Giving parents more choice over the type of school their children can attend raises academic attainment but leads to more unhappy pupils, researchers have found.

This is because schools that face greater competition for pupils are more likely to adopt teaching methods which, although academically effective, are not necessarily inspiring or enjoyable for children, according to academics from the London School of Economics and Political Science (LSE).

These methods include "boring" teaching styles involving drill and repetition, more homework, hierarchical pupil-teacher relations and increased pressure from parents, according to a study published in the Economics of Education Review.

'Sacrificing pupil enjoyment'

Using pupil data on 15-year-olds across 34 Organisation for Economic Cooperation and Development countries, including the UK, the researchers analysed pupil wellbeing and academic efficiency.
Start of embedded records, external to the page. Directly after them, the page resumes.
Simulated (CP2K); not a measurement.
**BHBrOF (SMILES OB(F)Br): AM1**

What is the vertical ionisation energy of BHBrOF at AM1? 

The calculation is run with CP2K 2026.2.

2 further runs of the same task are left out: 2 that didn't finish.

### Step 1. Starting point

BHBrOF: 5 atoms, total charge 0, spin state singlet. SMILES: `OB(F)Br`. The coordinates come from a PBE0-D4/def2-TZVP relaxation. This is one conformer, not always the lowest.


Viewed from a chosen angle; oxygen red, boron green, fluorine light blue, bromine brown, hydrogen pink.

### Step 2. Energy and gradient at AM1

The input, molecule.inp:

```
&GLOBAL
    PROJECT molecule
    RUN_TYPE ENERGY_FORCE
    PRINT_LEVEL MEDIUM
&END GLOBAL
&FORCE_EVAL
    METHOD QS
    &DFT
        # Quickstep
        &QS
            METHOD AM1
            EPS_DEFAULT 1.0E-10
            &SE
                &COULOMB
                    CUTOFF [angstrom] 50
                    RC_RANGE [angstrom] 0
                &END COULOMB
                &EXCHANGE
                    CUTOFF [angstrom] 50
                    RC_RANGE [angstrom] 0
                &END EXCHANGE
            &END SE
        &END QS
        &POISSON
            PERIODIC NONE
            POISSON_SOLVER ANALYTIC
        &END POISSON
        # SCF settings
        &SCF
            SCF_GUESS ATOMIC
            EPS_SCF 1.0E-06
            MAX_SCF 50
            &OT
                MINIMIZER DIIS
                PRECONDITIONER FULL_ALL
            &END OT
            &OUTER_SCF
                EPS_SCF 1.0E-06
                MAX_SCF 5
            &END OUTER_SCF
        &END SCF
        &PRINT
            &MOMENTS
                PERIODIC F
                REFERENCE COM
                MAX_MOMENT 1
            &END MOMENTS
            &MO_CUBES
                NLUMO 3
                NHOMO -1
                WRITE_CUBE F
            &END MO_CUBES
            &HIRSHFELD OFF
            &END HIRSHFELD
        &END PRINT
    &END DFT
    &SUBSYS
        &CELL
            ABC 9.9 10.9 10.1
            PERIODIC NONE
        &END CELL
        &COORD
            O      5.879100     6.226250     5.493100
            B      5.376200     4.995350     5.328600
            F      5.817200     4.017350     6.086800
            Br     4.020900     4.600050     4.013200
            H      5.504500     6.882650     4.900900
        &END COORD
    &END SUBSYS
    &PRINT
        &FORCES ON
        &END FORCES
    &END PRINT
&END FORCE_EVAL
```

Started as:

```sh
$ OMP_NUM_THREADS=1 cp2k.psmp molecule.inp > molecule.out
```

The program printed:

They found that the inclusion of "autonomous" schools in education systems – such as academies, faith schools and private schools – increases choice and therefore competition, which sharpens schools’ focus on academic achievement but also has negative effects on pupil wellbeing.

The study suggests that there is a "trade-off" between pupil attainment and pupil wellbeing, which it says policymakers should be mindful of.

Author of the study Gabriel Heller-Sahlgren said: “The idea that effective learning and pupil enjoyment go hand in hand is a cornerstone of modern educational theory. Yet there is little evidence supporting it.

"On the contrary, research suggests that effective learning often involves activities, such as drill and repetition, which many would describe as boring and tough.

"It is, therefore, not surprising to find that interventions that raise academic achievement often have negative effects on pupil happiness. This shows that the concept of trade-offs must be taken seriously also in education."